Multicast very slow
-
@plegrand OK very good. This tells us that your network between the fog server and the target computer is good. You are getting ~28MB/s transfer rate. That’s a bit of a lie because your 100MB/s network can only transfer 12MB/s. The 20MB/s is the rate at which partclone can expand the image onto the disk of the target computer. But if you can’t feed partclone fast enough that rate will drop off quickly. If you are getting an expansion rate of the image faster than the network speeds your network rate is good.
Now can you make the same test with a computer located on the switch far away from the FOG server. In your drawing it would be the switch I want to test on the left of the drawing. This test will be the full network path between the fog server and the target PC.

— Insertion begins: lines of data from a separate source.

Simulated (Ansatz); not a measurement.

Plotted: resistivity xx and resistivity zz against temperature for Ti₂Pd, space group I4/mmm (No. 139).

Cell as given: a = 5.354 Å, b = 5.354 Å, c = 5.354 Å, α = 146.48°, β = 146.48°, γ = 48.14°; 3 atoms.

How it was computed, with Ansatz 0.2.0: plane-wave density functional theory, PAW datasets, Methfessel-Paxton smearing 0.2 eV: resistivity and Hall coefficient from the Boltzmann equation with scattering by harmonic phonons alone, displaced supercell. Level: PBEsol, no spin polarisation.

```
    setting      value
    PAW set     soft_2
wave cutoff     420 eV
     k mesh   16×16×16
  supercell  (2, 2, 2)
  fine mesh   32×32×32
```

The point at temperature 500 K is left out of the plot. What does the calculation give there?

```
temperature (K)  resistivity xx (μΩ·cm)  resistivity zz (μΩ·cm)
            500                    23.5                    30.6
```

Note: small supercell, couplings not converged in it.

One question I didn’t ask, how many target computers are in your multicast session?
-
@george1421
To answer to your last question it was a session with 15 target computer and theses target computer was very near the fog server, on my drawing it’s the swith just below the fog server -
@plegrand Well that makes me think a little differently if they are that near to your fog server.
Ok lets do a new test for multicast. Lets test 2 computers and then 3 computers. Now these computers must be the same model as the one done in your first test. We need to remove the variable of different models in this test.
What I expect to see for 2 computers is about the same speed as 1 computer in the multicast. For 3 computers slightly less than 2 computers. In my mind I question at what point do we go from an acceptable level of speed to bad.
I can tell you with unicasting on a pure 1GbE network you can fill up a 1GbE link with 3 simultaneous unicast deployments of FOG with modern target computers. That is a concern for the link to the fog server and switch to switch links mainly. Under a multicast you should get just slightly less than unicast speeds.
-
@plegrand Also I just looked into these switching thinking they were old. They are not (at least performance wise) they are better capacity than Cisco small business switch SG300.
So I have to ask you why are you running 100MB/s to the desktops?
Do you have the capabilities to run a second network wire from the switch where the fog server is to the switch where the target computers are? (I’ll explain more if you can).
-
@george1421
With a target computer far from the fog server it seems to works alsofile:///home/pascal/Bureau/multicast-205.jpg
-
@george1421
I’m not sure to well understand
Actually my diagram is not “really” true.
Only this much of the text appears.